Ideas & Debate

Why companies need to reconnect business success with social progress

tree

Eldoret City Marathon director Moses Tanui (right) and Uasin Gishu County Ecosystem Conservator Thomas Kiptoo during a tree planting exercise at Kapseret Forest on September 11, 2020. PHOTO | JARED NYATAYA | NMG

Summary

  • The principle of shared value advocates creating business value in a way that also creates value for both the society and the environment. In essence, businesses must reconnect company success with social progress.

Historically, companies have invested in corporate social responsibility programmes which have mostly taken the form of philanthropic engagements.

And whilst there is nothing wrong with businesses giving back to the communities within which they operate, this approach is undergoing a fundamental transformation as businesses increasingly realise that these efforts could be more sustainable and impactful if they became part of the core business.

Today, it has become more apparent that businesses can make money by resolving deep-rooted societal, economic, and environmental challenges.

Various empirical studies indicate that unless affirmative action is taken now, environmental degradation will continue to deplete food production and access to water, with compounded adverse impact on lives and livelihoods.

In line with this, it is imperative for leaders to act today in order to safeguard not only the future of our children, but also the sustainability of the businesses that we run.

The solution to this lies in the principle of shared value, which advocates creating business value in a way that also creates value for both the society and the environment. In essence, businesses must reconnect company success with social progress.

That’s the bedrock of sustainable business development and the impetus behind the launch of our Absa Sustainability Commitment report last month.

Over the last one year, Absa Bank Kenya has embarked on a journey to embed sustainability as a strategic business principle with the objective of creating incremental shared value for all our stakeholders, both in the way we do business and the services and products we offer.

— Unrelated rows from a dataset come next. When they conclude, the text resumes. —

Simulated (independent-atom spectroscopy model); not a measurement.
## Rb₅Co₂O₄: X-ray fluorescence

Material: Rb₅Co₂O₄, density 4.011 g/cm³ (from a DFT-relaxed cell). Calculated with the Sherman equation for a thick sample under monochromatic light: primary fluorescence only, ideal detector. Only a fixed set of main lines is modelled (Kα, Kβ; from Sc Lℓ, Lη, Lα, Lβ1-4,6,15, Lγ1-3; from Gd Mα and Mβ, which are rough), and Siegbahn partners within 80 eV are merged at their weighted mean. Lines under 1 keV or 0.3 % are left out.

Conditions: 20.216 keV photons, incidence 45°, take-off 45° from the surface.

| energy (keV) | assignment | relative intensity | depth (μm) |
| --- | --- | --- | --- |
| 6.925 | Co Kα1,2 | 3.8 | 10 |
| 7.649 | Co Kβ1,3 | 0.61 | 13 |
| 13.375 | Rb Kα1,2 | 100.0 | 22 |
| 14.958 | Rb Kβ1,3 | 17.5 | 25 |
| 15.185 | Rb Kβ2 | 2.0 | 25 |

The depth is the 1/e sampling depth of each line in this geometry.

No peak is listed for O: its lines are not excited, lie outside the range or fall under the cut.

As part of this journey, we have marked several milestones among them the development of a Sustainability Strategy and Implementation Framework. Last year, we became one of the Signatories of the Principles for Responsible Banking, committing to strategically align our business with the Sustainable Development Goals and the Paris Agreement on Climate Change. We also became a signatory of the United Nations Global Compact.

Whilst we support the implementation of all the 17 SDGs, we have selected four high impact goals as our primary focus namely; Quality Education, Decent Work and Economic Growth, Reduced Inequalities as well as Responsible Consumption and Production.

We have identified SDG 16 on Peace, Justice and Strong Institutions as well as SGD 17 on Partnerships for the goals as key enablers to implement and scale our impact.

With our Sustainability Commitment Report, we have committed to focus our efforts on delivering the triple bottom line of people, planet and profit in all our strategies, products and propositions. We are taking a bold step that will inspire our innovation on social and environmental challenges in line with our commitment to be a more active force for good in the communities where we operate.

As a financial institution, we are in the businesses of lending and therefore we have committed to proactively increase our capital allocation and diversify our portfolio to support sectors that drive sustainable developments. These include renewable and clean energy industries; innovation and infrastructure, as well as funding financially excluded groups; sustainable cities and communities. We will also advocate and drive responsible consumption and production within value chains.

We recognise that diversity forms the fabric of modern society, making it an asset for our business and for that reason we commit to increase diversity in the supply chain focusing on Women, Youth, and Persons who are differently-abled. This is a sure way to foster innovation and creativity, while releasing unparalleled levels of productivity that impact business and society.

We acknowledge that we cannot meet the global goals without the involvement of young people, and we have committed to continue investing in their future through skills development with our ReadyToWork program.

We have also committed to increase the proportion of women across all levels of management and board positions in our organisation. Gender diversity is a proven enabler of better financial performance. We have made progress in this area and recommit to promoting further gender diversity within the bank.

We have committed to empower our suppliers and create awareness on corporate sustainability and responsible business practices. As we embark on our sustainability journey, we are empowering our suppliers on driving sustainable businesses through the SDGs and the UN Global compact principles underpinned by the shared value principle.

Mindful of our environment and recognising that we have a responsibility to safeguard it not just for ourselves but for the sake of future generations, we have committed to plant 10 million trees in the next five years.

In the famous words of the prominent environmentalist David Brower, we do not inherit the earth from our ancestors; we borrow it from our children. In line with this, we commit to increase biodiversity and encourage environmental responsibility through planting trees.

We are inviting other business leaders, partners and stakeholders to join us on this exciting journey and together, we shall make a difference.